The growth of the direct lending sector in the past decade or so has seen the industry become its own asset class, with institutional investors increasingly looking to allocate capital to managers of these strategies to find yield in what has been a prolonged period of historically low interest rates.

Recent rate rises by the U.S. Federal Reserve and the Bank of England – and a commitment from the European Central Bank to resume rate rises later in 2022 – have led some to question whether investors will hit the pause button on their direct lending allocations in anticipation of yield returning to public credit markets, where they can find more transparency and better liquidity versus their private credit investments.

The lack of publicly available data in private markets has been, and remains, a source of frustration for investors because it makes it difficult to independently assess the performance of their underlying investments, not to mention the blind pool risk inherent in almost all private markets allocations. That’s according to Sophie Batoua, Chief Investment Officer at London-based direct lending investment manager Fintex Capital.

“The private debt market has historically suffered from a lack of transparency due to the absence of publicly available information on investments. This is particularly acute in Europe, where even non-bank consumer lenders publish very little information about their performance. Also, there is no set standard for reporting, which makes comparisons between different investments hard,” she said. “Also, for those investing in a fund, they are investing based on past performance and will have little to no oversight of future investments. These investors will need to get comfort from understanding previous investments about how the fund underwrites risk and aligns interests.”
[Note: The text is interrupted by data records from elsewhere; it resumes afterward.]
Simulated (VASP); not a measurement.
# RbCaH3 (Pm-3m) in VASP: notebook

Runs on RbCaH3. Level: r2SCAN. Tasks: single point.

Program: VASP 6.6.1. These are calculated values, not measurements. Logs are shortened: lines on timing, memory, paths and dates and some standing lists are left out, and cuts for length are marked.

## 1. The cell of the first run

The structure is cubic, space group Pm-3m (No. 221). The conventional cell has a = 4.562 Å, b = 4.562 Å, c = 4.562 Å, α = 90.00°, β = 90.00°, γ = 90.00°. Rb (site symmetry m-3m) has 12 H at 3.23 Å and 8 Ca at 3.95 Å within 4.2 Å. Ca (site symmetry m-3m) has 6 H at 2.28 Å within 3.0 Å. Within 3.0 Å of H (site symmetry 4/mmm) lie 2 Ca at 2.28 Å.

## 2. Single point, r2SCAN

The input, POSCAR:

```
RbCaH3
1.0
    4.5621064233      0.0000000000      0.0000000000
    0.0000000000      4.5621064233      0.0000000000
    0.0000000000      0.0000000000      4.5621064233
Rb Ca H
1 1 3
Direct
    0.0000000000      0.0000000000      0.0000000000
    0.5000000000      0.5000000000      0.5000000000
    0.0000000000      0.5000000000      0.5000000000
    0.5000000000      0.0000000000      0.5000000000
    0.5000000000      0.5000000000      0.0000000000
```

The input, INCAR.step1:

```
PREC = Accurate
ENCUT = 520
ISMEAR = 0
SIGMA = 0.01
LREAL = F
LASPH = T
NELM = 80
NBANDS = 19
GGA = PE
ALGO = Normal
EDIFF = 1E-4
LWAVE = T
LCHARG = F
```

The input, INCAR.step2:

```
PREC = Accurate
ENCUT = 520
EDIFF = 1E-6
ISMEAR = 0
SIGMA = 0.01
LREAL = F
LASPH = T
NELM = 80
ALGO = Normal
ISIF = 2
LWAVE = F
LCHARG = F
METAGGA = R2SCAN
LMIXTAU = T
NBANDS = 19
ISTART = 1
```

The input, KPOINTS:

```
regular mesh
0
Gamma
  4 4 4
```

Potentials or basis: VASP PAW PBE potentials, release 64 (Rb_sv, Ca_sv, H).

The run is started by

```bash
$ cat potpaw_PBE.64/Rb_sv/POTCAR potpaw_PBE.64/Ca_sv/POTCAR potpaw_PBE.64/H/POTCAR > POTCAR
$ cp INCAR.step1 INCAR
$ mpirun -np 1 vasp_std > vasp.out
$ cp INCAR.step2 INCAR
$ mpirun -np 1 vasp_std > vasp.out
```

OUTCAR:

The industry is pushing for better transparency, however. The Standards Board for Alternative Investments is pushing for the adoption of robust industry standards in areas such as governance, risk management, valuation and disclosure, including standardised risk reporting via the Open Protocol in the sector; in February this year, the European Leveraged Finance Association published its Technical Guide For Valuation Of Private Debt Investments, a document designed to support best practice in valuing loans for both investors and managers; and the Alternative Credit Council Alternative Credit Council is leading a credit data harmonisation initiative with the UN Principles for Responsible Investment and Loan Syndications Trading Association that will also support material and consistent ESG data disclosure to investors across the private and syndicated credit markets as well; as updating its private credit due diligence questionnaire to support investors' pre-allocation due diligence. In addition to the numerous initiatives above, Batoua says that some investors are even willing to accept a trade-off to get more comfortable about what they are exposed to.

“We are seeing a growing number of investors who are willing to put transparency over profit because they want to understand more about their investments. They would rather have greater control and transparency over their investments at the expense of slightly lower returns because of the increased awareness and reporting requirements around ESG and the reputational risk around investing in private credit.”

Investors aren’t expecting to get access to freely available data that they can in public equity markets and government bonds, of course. But they are expecting more on a direct basis from their managers, and technology is one area that direct lending managers are investing in to provide this added transparency, particularly around investor reporting, that their clients are craving.

Seemingly mundane tasks, such as a monthly or quarterly update provided to an investor, can remain a clunky process, with managers still printing off reams and reams of documents for their clients to review. Fintex Capital has developed their own system, which they think will become a blueprint for how the industry will end up working.

“We have our own proprietary investor portal that we have developed ourselves. We think it’s the most transparent in the private debt market because it offers our clients a completely transparent, 360° overview of their investments that’s available 24/7. It also has an archive showing past investments, fund performance, previous distributions, and all prior investment communication. It’s a win-win because the client experience is streamlined, and we are able to save reporting time and resources. It’s something that we think most private debt managers will end up providing,” said Batoua.

Getting to a more transparent destination won’t be a quick journey for the direct lending space, though. There will always be some managers that like to operate without greater transparency and there will always be some investors who are not as concerned about it, so long as their managers are making them money. And other challenges in the space remain: the lack of liquidity in the sector is the other issue that is most mentioned, although investors tend to me more comfortable with that, willing to swap liquidity for the ‘illiquidity premium’ that private markets investments say they provide. Additionally, the secondary market for LP interests in private credit funds is becoming more robust, mirroring the private equity sector’s now well-established secondary market.

But for those investors that put transparency near the top of their wish list, Batoua says that they should be expecting much more of their managers than they currently receive.

“It is important to understand that due to the nature of private debt, even in a more transparent world, it still won’t match the level of information available in the public equity markets, for example,” she said. “However, this shouldn’t prevent private credit managers from providing more information to their investors, nor from providing this in a format that is easily understandable. Why shouldn’t investors in private debt be provided with the same level of information and transparency that they get from their public equity and credit managers?”